Re-Inventing Multiple Choice: A critique of summative multiple choice assessment and a UDL redesign.
By: Justin Mark
Background:
My original motivation for this inquiry was to find evidence demonstrating the negatives of multiple choice style testing. I have used multiple-choice testing in past practice, but have always felt a bit guilty for doing so. As a young teacher, I wanted to fit in and follow the practices of the more experienced teachers. Multiple choice tests that I have used in the past, were often administered during exam week, and were required to take at least 1 hour to complete. Marking turnover for report card reporting in many cases only afforded a single day, so Scantron multiple-choice technology was efficient and allowed for timely reporting. Now entering my 15th year as an educator, I have long since abandoned the use multiple-choice summative assessment. In fact in the past five years I haven’t employed a single multiple-choice exam. For the past 6 years I have taught French 8-12 and History 12 at Cedar Secondary in SD68. My summative assessment is skill based and consists of an interview, a meaningful and guided written sample that reflects the structure lessons of the semester and a translation to test student’s reading comprehension. My assessment is meant to be meaningful, authentic and reflective of acquired and developing skills. From the perspective of a student taking M/C test I find them quite frustrating, as I often find the questions not to be mutually exclusive and sometimes ambiguous. I find myself wanting to debate the merits of the question, or argue for multiple interpretations of the answer during the test. Currently at Cedar Secondary we are engaged in discussions debating the most appropriate methods of assessments for our students. In our school we seem to be divided between those that believe that content based summative final assessment using multiple choice is best practice and those that feel more authentic styles of assessment such as showcases of learning, or skill based assessments are more meaningful. These discussions have fueled my inquiry.

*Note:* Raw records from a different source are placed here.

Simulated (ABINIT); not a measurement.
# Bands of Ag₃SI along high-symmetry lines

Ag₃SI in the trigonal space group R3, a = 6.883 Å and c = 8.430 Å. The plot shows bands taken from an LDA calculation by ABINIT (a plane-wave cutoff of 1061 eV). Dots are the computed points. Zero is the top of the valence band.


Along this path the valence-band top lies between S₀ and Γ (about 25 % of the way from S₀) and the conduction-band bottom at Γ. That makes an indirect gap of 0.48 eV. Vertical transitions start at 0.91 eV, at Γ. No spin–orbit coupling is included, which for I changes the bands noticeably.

Original Learning Activity
A sample of a standard multiple-choice test used for summative assessment. These computer generated questions are supplied through software designed by Glencoe’s Bon Voyage 1 program.
Chapitre 8 L'aéroport et l'avion
Link to Multiple-Choice questions - http://www.glencoe.com/qe/qe22.php?qi=501
Critique:
Before employing an UDL critique of the above multiple-choice assessment I wanted to review the general merits and criticism of multiple-choice assessment. Through the process of my research I found a very helpful table that outlined the pros and cons of multiple-choice style testing. According to the assessment guidelines at Antelope Valley College, many of the merits of M/C style assessment benefits the instructor and not the student. M/C type questions often access surface learning, may be misinterpreted and in many cases involve testing for lower level knowledge. In addition questions don’t allow students to explain or expand on their answers. Random selection or Scantron errors are also common.
Souce: http://www.avc.edu/administration/organizations/slo/common/documents/ProsandConsofAssessmenttools.pdf
Universal Design for Learning Critique:
For this critique I have chosen to employ the “Universal Design for Learning Guidelines” produced by CAST. The Glencoe Bon Voyage generated multiple-choice questions that I have selected for this critique do not meet many of the criteria for the categories of representation, action and expression and engagement. In my own practice I have witnessed many students “tune out” during extensive M/C assessment sittings. Often students are expected to complete content-based exams that contain hundreds of multiple-choice questions. Focusing on the category of representation, clearly this form of assessment provides a very limited display of information. In terms of providing multiple means of action and expression, one could argue that a paper based (Scantron) multiple-choice test is a limited form of assessment. Finally in terms of providing multiple means of engagement the M/C test is again extremely limited. Using the UDL guidelines to review the M/C assessment exposes its limitations in the categories of representation, expression and engagement.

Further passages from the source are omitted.